The saying goes that all real estate is local, but that does not mean that all homebuyers are local. According to the National Association of Realtors® 2015 international homebuyers report, global buyers spent an estimated $104 billion on housing in 2014, an increase of more than $10 billion from the previous year.
“We live in an international marketplace, and U.S real estate is extremely attractive to foreign buyers,” said 2015 President of the Eastern Bergen County Board of REALTORS Bowen Pak “International buyers recognize the Bergen County’s attractive prices compared to New York City, economic stability and well-defined property rights as an amazing opportunity for investment in their future.”
As more international buyers become a part of the fabric of American communities, they bring with them their many traditions and customs – including those that go along with moving into a new home. President Pak said, “223,000 Bergen County residents are Foreign Born, that is 33% of the total population. 51% of all homeowners are multi-national foreigners.” He explained this is why it is important to understand cultural relativity.

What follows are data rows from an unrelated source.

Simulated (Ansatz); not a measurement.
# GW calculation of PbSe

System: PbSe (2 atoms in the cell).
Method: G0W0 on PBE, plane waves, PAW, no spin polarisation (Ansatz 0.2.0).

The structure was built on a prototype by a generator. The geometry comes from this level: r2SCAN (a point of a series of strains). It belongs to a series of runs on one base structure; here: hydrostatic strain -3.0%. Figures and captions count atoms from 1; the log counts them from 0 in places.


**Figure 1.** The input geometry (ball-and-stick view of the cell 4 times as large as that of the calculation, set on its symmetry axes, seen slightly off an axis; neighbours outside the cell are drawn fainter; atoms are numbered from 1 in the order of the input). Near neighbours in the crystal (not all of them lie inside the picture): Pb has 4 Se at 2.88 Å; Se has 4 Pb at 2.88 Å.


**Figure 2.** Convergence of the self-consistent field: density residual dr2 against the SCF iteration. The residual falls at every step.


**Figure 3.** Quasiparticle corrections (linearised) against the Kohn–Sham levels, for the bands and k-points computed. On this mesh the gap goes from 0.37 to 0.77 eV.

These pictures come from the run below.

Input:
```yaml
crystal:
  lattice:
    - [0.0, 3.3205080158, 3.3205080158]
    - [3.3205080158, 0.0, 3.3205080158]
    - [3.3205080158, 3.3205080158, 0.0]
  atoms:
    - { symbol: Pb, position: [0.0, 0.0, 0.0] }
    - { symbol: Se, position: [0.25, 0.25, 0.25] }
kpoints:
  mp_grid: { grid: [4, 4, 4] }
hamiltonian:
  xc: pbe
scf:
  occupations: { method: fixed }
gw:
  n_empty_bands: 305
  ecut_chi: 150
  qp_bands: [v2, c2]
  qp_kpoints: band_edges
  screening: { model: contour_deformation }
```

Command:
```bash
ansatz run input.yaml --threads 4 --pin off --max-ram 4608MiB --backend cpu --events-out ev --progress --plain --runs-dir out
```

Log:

The EBCBOR Global Business Council has compiled a list of a few common housewarming traditions from around the globe, which you may want to use to welcome friends, family or neighbors into their new home.
Russia. According to Russian custom, a cat should cross over the threshold of the new home before anyone else enters. This is said to ensure that the homeowners will have a happy and prosperous life.
China. Before moving into a new home, Chinese custom is to shine a light in every corner, closet and wardrobe of the house. This is said to let any lingering spirits know that it is time to leave and how to find the way outside.
India. In India, it is considered lucky to move into a new house on Thursday, while Friday and Saturday are the unluckiest days to move. There is also the ceremonial housewarming known as ‘Grinha Pravesh,’ during which, in some parts of the country, a cow is allowed to walk through the house first, bringing good fortune to the homeowners.
France. When construction of a new home is finished, the French throw a traditional party called the ‘pendre la cremaillere,’ literally meaning ‘to hang the chimney hook.’ The phrase comes from medieval times when it was customary to invite over everyone who took part in the building of the house and eat dinner as a gesture of thanks. The food would be cooked in a large pot over a fire, where the chimney hook could be used to raise or lower the pot to heat or cool the food.
Buying a home in a foreign country can by a complicated and trying process, and Realtors® have the expertise to serve clients in a variety of international real estate transactions. So whether you are from Korea, Russia, India or Columbia, when you are ready to buy a home make sure to contact a Realtor®.
International buyers are consisting drawn to purchasing real estate in the U.S. for a variety of reasons, many cite the soundness of the government and financial systems which would better guarantee their home investment. These buyers also chose to purchase in the U.S. for its desirable location and climate, to be closer to family and friends, changes in work and employment, educational opportunities and affordable prices. Fourteen percent of international buyers purchased a property in the U.S. primarily for investment purposes. The quality of the Bergen County school system is an attractive feature for Russians living abroad.
The EBCBOR Global Business Council, recently named a Gold Council by the National Association of REALTORS®, hosts quarterly luncheons focusing on various topics in international real estate in addition to promoting important new and updates through its website and social media pages.